Introduction
In this lab, we will learn how to visualize discrete distributions using horizontal stacked bar charts. We will use Matplotlib, a popular plotting library in Python, to create a survey results visualization.
VM Tips
After the VM startup is done, click the top left corner to switch to the Notebook tab to access Jupyter Notebook for practice.
Sometimes, you may need to wait a few seconds for Jupyter Notebook to finish loading. The validation of operations cannot be automated because of limitations in Jupyter Notebook.
If you face issues during learning, feel free to ask Labby. Provide feedback after the session, and we will promptly resolve the problem for you.
Import Libraries
First, we will import the necessary libraries. We will use Matplotlib and Numpy in this lab.

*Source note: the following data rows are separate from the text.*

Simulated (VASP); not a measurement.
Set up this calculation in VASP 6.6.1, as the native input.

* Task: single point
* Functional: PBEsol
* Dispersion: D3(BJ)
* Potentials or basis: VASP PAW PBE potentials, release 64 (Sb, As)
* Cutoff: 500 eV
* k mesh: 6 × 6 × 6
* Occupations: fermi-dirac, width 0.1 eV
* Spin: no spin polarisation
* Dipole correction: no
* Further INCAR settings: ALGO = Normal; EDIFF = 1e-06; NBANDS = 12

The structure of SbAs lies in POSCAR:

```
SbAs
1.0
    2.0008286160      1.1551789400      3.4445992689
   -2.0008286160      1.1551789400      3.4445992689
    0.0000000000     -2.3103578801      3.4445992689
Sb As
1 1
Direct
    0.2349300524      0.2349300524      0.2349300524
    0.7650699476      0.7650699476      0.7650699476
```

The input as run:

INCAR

import matplotlib.pyplot as plt
import numpy as np
Prepare Data
We need to define the categories and survey results. In this example, we have a survey where people rated their agreement to questions on a five-element scale. We will define the categories as category_names and the survey results as results.
category_names = ['Strongly disagree', 'Disagree',
'Neither agree nor disagree', 'Agree', 'Strongly agree']
results = {
'Question 1': [10, 15, 17, 32, 26],
'Question 2': [26, 22, 29, 10, 13],
'Question 3': [35, 37, 7, 2, 19],
'Question 4': [32, 11, 9, 15, 33],
'Question 5': [21, 29, 5, 5, 40],
'Question 6': [8, 19, 5, 30, 38]
}
Define Function
Now, we will define a function called survey that takes in the results and category_names and creates a horizontal stacked bar chart visualization.
def survey(results, category_names):
"""
Parameters
----------
results : dict
A mapping from question labels to a list of answers per category.
It is assumed all lists contain the same number of entries and that
it matches the length of *category_names*.
category_names : list of str
The category labels.
"""
## Convert the results and categories to numpy arrays
labels = list(results.keys())
data = np.array(list(results.values()))
## Calculate cumulative sums of data for horizontal stacking
data_cum = data.cumsum(axis=1)
## Define category colors
category_colors = plt.colormaps['RdYlGn'](
np.linspace(0.15, 0.85, data.shape[1]))
## Create the plot and set axis properties
fig, ax = plt.subplots(figsize=(9.2, 5))
ax.invert_yaxis()
ax.xaxis.set_visible(False)
ax.set_xlim(0, np.sum(data, axis=1).max())
## Create the stacked bars and add bar labels
for i, (colname, color) in enumerate(zip(category_names, category_colors)):
widths = data[:, i]
starts = data_cum[:, i] - widths
rects = ax.barh(labels, widths, left=starts, height=0.5,
label=colname, color=color)
r, g, b, _ = color
text_color = 'white' if r * g * b < 0.5 else 'darkgrey'
ax.bar_label(rects, label_type='center', color=text_color)
## Add legend
ax.legend(ncols=len(category_names), bbox_to_anchor=(0, 1),
loc='lower left', fontsize='small')
return fig, ax
Call Function and Display Results
Finally, we will call the survey function with the results and category_names as inputs and display the resulting visualization.
survey(results, category_names)
plt.show()
Summary
In this lab, we learned how to create a horizontal stacked bar chart to visualize discrete distributions using Matplotlib. We defined the categories and survey results, created a function to generate the plot, and displayed the results. This technique can be useful for visualizing survey results or other types of discrete distributions.